The violent protests that have swept Catalonia over the jailing of nine separatist leaders have involved veteran anarchists and youthful troublemakers as well as outraged separatists, some of whom became radicalised only recently.

“I am 24, have a masters and a job and I never imagined myself setting fire to a barricade with my face masked,” said one protester who gave her name only as Aida.

She has joined in protests every day since they erupted in the region after Spain’s Supreme Court on Monday sentenced nine Catalan separatist leaders to up to 13 years in jail for sedition over a failed 2017 independence bid.

Nearly 600 people have been injured in clashes with police since the protests started. Demonstrators have set fire to cars and garbage bins and thrown rocks at police, who have responded with batons and rubber bullets.

“I don’t justify the violence, but we are simply defending ourselves from the repression of the police,” Aida said.

Like Aida, those responsible for the violence are all young, sometimes even minors. They are not intimidated by the television crews, sometimes waving to the camera or dancing in front of burning barricades.

Olivier Cauberghs, a Belgian expert in detecting and preventing radicalisation, said young pro-independence Catalans who have only recently turned to violence have “gone through a long process and didn’t decide to turn violent” overnight.

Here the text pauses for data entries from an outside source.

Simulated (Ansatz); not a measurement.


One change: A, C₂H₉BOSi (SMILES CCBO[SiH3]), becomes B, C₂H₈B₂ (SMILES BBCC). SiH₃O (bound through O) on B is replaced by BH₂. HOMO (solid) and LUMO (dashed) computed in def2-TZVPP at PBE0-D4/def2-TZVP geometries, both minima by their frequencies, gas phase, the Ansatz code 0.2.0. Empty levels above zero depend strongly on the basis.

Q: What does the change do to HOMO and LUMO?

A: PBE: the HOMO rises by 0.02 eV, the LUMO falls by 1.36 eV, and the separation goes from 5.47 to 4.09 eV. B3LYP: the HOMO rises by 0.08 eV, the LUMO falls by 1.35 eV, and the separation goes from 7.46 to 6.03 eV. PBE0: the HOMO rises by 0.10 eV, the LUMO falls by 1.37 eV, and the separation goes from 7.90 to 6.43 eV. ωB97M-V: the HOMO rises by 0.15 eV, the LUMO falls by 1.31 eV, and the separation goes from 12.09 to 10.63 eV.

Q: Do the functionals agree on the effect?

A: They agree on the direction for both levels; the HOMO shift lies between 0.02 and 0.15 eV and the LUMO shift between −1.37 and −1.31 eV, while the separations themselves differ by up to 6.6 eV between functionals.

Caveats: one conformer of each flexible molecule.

They are reacting to police violence that marred a banned independence referendum held in October 2017 and the failed declaration of independence that followed, Cauberghs said.

The expert, who works with Belgian police and is in Barcelona to observe the protests, told AFP the youths appeared to be letting off steam.

Unlike the anarchists who perpetually commit violence against police, these young separatist activists “will go back to their stuff”, he added.

 Foreign radicals

Alongside these frustrated separatists, there are more experienced groups who wear balaclavas and are usually on the frontlines of the clashes with police.

“The tactics they use are not from someone who is using violence for the first time,” Cauberghs said.

“They fall within an anarchist profile, they attack the police no matter what, since they are a physical representation of the state.”

Further evidence of an anarchist presence is the appearance of graffiti with the popular anarchist acronym ACAB, which stands for “All Cops Are Bastards”, on walls, bus shelters and storefronts.

Spanish Interior Minister Fernando Grande-Marlaska said Friday that “violent groups who focus their violence on national police in an organised way” were among those behind the violence.

He did not rule out the possibility that radical youths had come from other European nations to cause trouble.

An interior ministry spokesman said 13 percent of the people arrested at the protests were foreigners.

‘Cause chaos’

Other youths, who are unemployed and not political, say they are at the protests with the intention of causing unrest.

“I feel Spanish and I am not a separatist. I come to cause chaos and also because I don’t think it is right to put politicians in jail for their opinions,” one 19-year-old told AFP.

He declined to be named because he took part in violence against police.

The police “must understand that we know how to show our displeasure, we are not afraid of anything,” he added.

His 17-year-old friend, who also declined to be named, is of Venezuelan origin and lives in a juvenile welfare home.

He also criticised “police violence”.

The two youths, who live in a Barcelona suburb, do not speak Catalan and have no links to the separatist movement.

“These youths don’t have a good education, no jobs and no future perspective,” Cauberghs said.

“They express their frustration against a society that treats them without justice.”